Convert the encyclopedia vocabulary based on the MediaWiki framework into an Rime dictionary

This article is transcoded by SimpRead, original at sspai.com

The open-source input method RIME, combined with carefully developed input schemes like Wusong Pinyin, already meets daily needs—it usually comes with comprehensive common word libraries.

However, these everyday word libraries cannot cover everything, and specialized vocabulary in some fields may not be included. For example, when I write articles about games or animated series, I often encounter character names, place names, and terminology not recorded by the input method. Therefore, I often have to futz around with the candidate words, unknowingly greatly reducing input efficiency.

Fortunately, RIME users can stand on the shoulders of MediaWiki encyclopedia volunteers [Note 1]. The entries of these encyclopedias themselves are very rich and professional corpora.

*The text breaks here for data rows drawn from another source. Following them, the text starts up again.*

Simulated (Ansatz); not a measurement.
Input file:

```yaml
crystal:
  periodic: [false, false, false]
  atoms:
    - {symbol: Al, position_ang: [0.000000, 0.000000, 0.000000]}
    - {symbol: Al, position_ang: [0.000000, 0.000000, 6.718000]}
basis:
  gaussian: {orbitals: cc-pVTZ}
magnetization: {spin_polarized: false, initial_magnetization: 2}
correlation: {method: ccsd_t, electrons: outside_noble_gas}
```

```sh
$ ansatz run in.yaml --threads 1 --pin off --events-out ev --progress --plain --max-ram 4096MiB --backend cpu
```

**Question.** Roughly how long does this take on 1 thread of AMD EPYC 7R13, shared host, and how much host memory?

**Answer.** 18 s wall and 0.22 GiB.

MediaWiki is an encyclopedia platform developed by the Wikimedia Foundation, and Wikipedia is built on it. Well-known platforms such as Moegirlpedia, Bilibili Game Wiki (BWiki) are also constructed based on MediaWiki. You can use the tool MW2Fcitx (MediaWiki To Fcitx) to turn these encyclopedia entry names into RIME dictionaries, greatly expanding your RIME input experience.

Background: How did I discover MW2Fcitx?

My main laptop runs Arch Linux. After configuring the Arch Linux CN repository, I wanted to install the RIME input method and searched for it in Pacman. Then, something magical appeared in the search results:

$ pacman -Ss fcitx rime
...
archlinuxcn/fcitx5-pinyin-moegirl-rime 20220218-1
    Fcitx 5 Pinyin Dictionary from zh.moegirl.org.cn
archlinuxcn/fcitx5-pinyin-zhwiki-rime 20210120-1
    Fcitx 5 Pinyin Dictionary from zh.wikipedia.org for rime
...

Wow, these are dictionaries specially made for RIME, sourced respectively from Moegirlpedia and Wikipedia. The entries of encyclopedia platforms themselves are treasure troves of corpora; adding them can greatly enhance the input experience, no longer struggling to piece together words letter by letter. Especially for Moegirlpedia’s dictionary, it is a great blessing for ACG enthusiasts using Zhongzhouyun, who no longer have to worry about typing out anime or character names!

Obviously, creating these dictionaries does not require manually looking through encyclopedia entries one by one. They are all generated using MW2Fcitx.

MW2Fcitx can call the MediaWiki API to fetch all entry titles from MediaWiki-based encyclopedias and compile them into dictionaries usable by various input methods. Since Wikipedia and Moegirlpedia are based on MediaWiki, MW2Fcitx naturally supports them.

Installing MW2Fcitx

MW2Fcitx is developed in Python. If your computer does not have Python installed, you can refer to the Rookie Tutorial documentation.

Note:

On Windows, you can only use the official version of Python.

It is known that MSYS2’s Python cannot properly install MW2Fcitx dependencies and will fail during installation; Python installed via Scoop lacks the Pip tool.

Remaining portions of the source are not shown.